13.3" HD 720p
Apple landed an important punch against Microsoft some years back by becoming a popular platform among devs building new applications. The resource-vampire Windows Vista, Microsoft’s effective hiatus on new releases, the power of MacBooks and rise of the web as a runtime saw Microsoft lose its grip on an influential and …
13.3" HD 720p
and glossy too. ffs. Earth calling ultrabook manufacturers, anyone listening?
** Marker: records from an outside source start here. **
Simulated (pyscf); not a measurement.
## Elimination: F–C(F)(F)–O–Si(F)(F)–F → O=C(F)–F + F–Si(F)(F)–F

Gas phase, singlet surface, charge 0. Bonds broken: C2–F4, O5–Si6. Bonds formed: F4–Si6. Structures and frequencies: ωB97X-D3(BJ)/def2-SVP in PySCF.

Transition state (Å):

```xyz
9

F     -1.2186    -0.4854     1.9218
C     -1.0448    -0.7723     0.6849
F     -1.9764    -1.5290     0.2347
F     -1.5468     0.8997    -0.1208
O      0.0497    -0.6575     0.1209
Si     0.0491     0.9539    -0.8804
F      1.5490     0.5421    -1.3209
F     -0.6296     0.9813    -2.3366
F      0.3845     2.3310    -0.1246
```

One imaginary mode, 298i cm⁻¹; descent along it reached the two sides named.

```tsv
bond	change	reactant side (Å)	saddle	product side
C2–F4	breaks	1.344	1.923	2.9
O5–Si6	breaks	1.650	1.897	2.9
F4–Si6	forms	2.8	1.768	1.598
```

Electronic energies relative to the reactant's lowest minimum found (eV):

Curiously, the specs don't list the display resolution - but I have one, it has a 1080p matte IPS display (google for reviews if you don't take my word for it), and what a wonderful display it is. And although there's no Linux option available by default (mine came with Windows 7), so far the only thing that has not worked out of the box is NVidia Optimus (for which there is Bumblebee). That, and adjusting the keyboard backlight and display brightness with fn+F*, but I don't mind - by default the keyboard backlight is automatic, which is fine by me, and I prefer to set sensible defaults through power management for the display brightness and leave it at that. Should you be so inclined you can get these to work, at least via scripts (and you could bind them to some keyboard combinations with xbindkeys or something similar), I just haven't bothered). This is with Arch, I recon with the likes of *buntu the experience should be the same if not easier.
Nobody is even trying to make the laptops you want.
I recently tried to find a laptop that met my needs, and found that literally only Sony made laptops that came close. Then I found out they had proprietary SSDs, and sighed. But upon realising I could shove an SSD in the optical bay instead, I went ahead and grabbed a 13" Z series Vaio. I don't particularly like Sony all that much, but it seems nothing else met what I was actually looking for. (Also has discrete graphics, another requirement).
When you look for stuff, you get an absolute sea of 1366x768 junk, onboard graphics, glossy screens, one button trackpads, and if it's not just that, they're heavy beasts. If you're lucky, of course, it'll also come with a pointless (saves no appreciable power) 5400 RPM HDD to round the deal off.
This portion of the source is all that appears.